1. A method for fabricating a thin film, comprising the steps of:

preparing a plasma CVD apparatus,

setting a tubular member in said plasma CVD apparatus,

creating a pressure difference along a long direction of said tubular member, to introduce a plasma raw material gas into said tubular member commensurate with said pressure difference, and

chemically reacting said plasma raw material gas on an inner wall of said tubular member to fabricate a thin film on said inner wall.

2. A fabricating method as defined in claim 1, wherein said pressure difference is determined so that the pressure in the back side space of said tubular member is set to be tenth or below of the pressure in the front space of said tubular member.

3. A fabricating method as defined in claim 1, further comprising the step of generating a given magnetic field along said long direction of said tubular member, wherein said plasma raw material gas is introduced into said tubular member with trapped by said magnetic field.

4. A fabricating method as defined in claim 3, wherein said magnetic field is converged in a direction perpendicular to said long direction of said tubular member so that the dimension of said magnetic field is set to be in the order of the inner diameter of said tubular member.

5. A fabricating method as defined in claim 4, wherein the strength of said magnetic field is set to 2.0×10−7/r (T) or over, on condition that the minimum diameter of said tubular member is defined as “r”.

6. A fabricating method as defined in claim 1, further comprising the step of generating a given electric field along said long direction of said tubular member, wherein said plasma raw material gas is introduced into said tubular member commensurate with said electric field.

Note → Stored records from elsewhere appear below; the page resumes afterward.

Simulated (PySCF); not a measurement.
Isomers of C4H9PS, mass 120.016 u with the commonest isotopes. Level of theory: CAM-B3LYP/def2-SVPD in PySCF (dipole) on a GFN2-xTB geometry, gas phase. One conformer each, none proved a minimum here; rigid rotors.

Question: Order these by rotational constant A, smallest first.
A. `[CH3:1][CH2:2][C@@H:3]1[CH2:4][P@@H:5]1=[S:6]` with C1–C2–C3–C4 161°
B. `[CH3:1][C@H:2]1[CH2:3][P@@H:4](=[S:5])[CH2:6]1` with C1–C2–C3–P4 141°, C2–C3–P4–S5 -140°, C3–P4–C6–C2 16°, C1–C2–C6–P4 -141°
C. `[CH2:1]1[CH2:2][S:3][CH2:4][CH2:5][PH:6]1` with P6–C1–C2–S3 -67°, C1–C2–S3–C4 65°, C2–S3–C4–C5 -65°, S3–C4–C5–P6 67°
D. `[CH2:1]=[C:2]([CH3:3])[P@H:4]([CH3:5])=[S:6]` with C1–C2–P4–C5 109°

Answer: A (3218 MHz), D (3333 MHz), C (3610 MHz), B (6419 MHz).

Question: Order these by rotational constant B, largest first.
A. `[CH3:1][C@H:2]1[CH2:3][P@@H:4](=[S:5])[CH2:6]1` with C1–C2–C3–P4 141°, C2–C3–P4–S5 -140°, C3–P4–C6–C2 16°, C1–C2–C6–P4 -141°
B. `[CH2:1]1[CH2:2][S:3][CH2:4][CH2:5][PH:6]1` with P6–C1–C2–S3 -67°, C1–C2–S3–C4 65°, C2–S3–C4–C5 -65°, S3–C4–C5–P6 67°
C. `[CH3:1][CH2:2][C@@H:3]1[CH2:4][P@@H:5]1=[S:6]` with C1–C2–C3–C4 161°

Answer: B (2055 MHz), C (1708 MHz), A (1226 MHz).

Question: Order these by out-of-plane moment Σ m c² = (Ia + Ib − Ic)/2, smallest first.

7. A fabricating method as defined in claim 6, wherein the strength of said electric field is set within 20-200 kV/m.

8. A fabricating method as defined in claim 1, wherein the inner diameter of said tubular member is set within 0.001-1 mm.

9. A fabricating method as defined in claim 1, wherein said thin film is made of diamond or diamond-like carbon.

10. An apparatus for fabricating a thin film on an inner wall of a tubular member, comprising:

a given plasma CVD apparatus, and

a pressure difference-creating means to create a given pressure difference along a long direction of said tubular member,

wherein a given plasma raw material gas is introduced into said tubular member commensurate with said pressure difference.

11. A fabricating apparatus as defined in claim 10, wherein by means of said pressure difference-creating means, the pressure in the back side space of said tubular member is set to be tenth or below of the pressure in the front space of said tubular member.

12. A fabricating apparatus as defined in claim 11, further comprising a magnetic field-generating means to generate a given magnetic field along said long direction of said tubular member, wherein said plasma raw material gas is introduced into said tubular member with trapped by said magnetic field.

13. A fabricating apparatus as defined in claim 12, wherein by means of said magnetic field-generating means, said magnetic field is converged in a direction perpendicular to said long direction of said tubular member so that the dimension of said magnetic field is set to be in the order of the inner diameter of said tubular member.

14. A fabricating apparatus as defined in claim 10, further comprising an electric field-generating means to generate a given electric field along said long direction of said tubular member, wherein said plasma raw material gas is introduced into said tubular member commensurate with said electric field.